If Borşa, situated in the extreme eastern part of the county, is better known for tourists as “little Switzerland”, being an ideal place for a winter ski resort (even on Olympic level!), few people know that, at the summer solstice, it hosts a festival called “Nopţi de Sânziene” (Midsummer Nights). The festival has been happening for over two decades by now and it is superimposed on an ancient custom.

Each year, on the night of the 24th of June, lads and children, and also maids whirl around their heads burning torches. The torches are made some days before, out of dry straw split into four or eight in the middle of which they put resin collected from spruce and fir trees. In order to light them faster, they add wood splinters and tow. (Afterwards, the torches will be put on vegetable beds or between the rows with potatoes to protect them from pests.) It is also then that the girls pick “sânziene” (ladies’ bedstraw) flowers, and during the night, in hidden places, they bathe naked in the waters of Repedea, Vişeu or Tişlea. The festival “Nopţi de Sânziene”is held in the town and begins with a promenade, a presentation the folk costumes, after which the folk assemblies present their performances on an outdoor stage.

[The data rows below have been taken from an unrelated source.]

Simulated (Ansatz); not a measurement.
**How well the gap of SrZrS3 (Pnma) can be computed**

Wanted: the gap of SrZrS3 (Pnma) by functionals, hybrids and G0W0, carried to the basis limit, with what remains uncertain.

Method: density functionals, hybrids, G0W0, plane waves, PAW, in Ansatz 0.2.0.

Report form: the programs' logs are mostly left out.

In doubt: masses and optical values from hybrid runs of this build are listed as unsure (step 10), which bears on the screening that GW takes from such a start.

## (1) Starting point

In the past, the feast was celebrated in other Maramures communities as well, e. g. in the villages of Vişeu, Săcel and Budeşti.

In the traditional society the blooming of the “sânziene” marked the beginning of the summer agricultural works, the cutting of hay etc. Groups of children and lads used to climb on the hills with torches, gathered in circles, lit their torches and whirled them round their heads in the direction of the Sun’s rotation.

During the same night, they used to make wreaths of “sânziene” (Lat.Galium verum, Rubiaceae family) and throw them on the roof, one for each family member. According to tradition that night the wind is stronger. Those whose wreath did not fall down could expect to have a beautiful life. It is also said that “the same night, the beautiful fairy Zâna Sânziana bathes in the waters of Vişeu and then puts on a long white shirt made of the flowers whose name she bears”.

According to folk tradition, Sânziana is a mythical character, identified with the Moon, the Sun’s sister, or with a fairy of flowers. On an ancestral cultural level she used to be the goddess of love and of flowers.

As concerns the etymology of the name, researchers have two theories: the noun Sânzeana comes from Sancta Zea (the feminine of Zeus), like “Sângeorz” from the Latin Sanctus Georgius (“Saint George”); in the same way the name of the goddess Diana (Sancta Diana) has become in Romanian Ileana or Diana (Ileana Sânziana). There is a third hypothesis according to which the two mythological figures – Ileana for the Geats and Diana for the Romans – have been superimposed, having the same function. Thus, the same divinity, with different names in two different cultures, had been venerated under both names.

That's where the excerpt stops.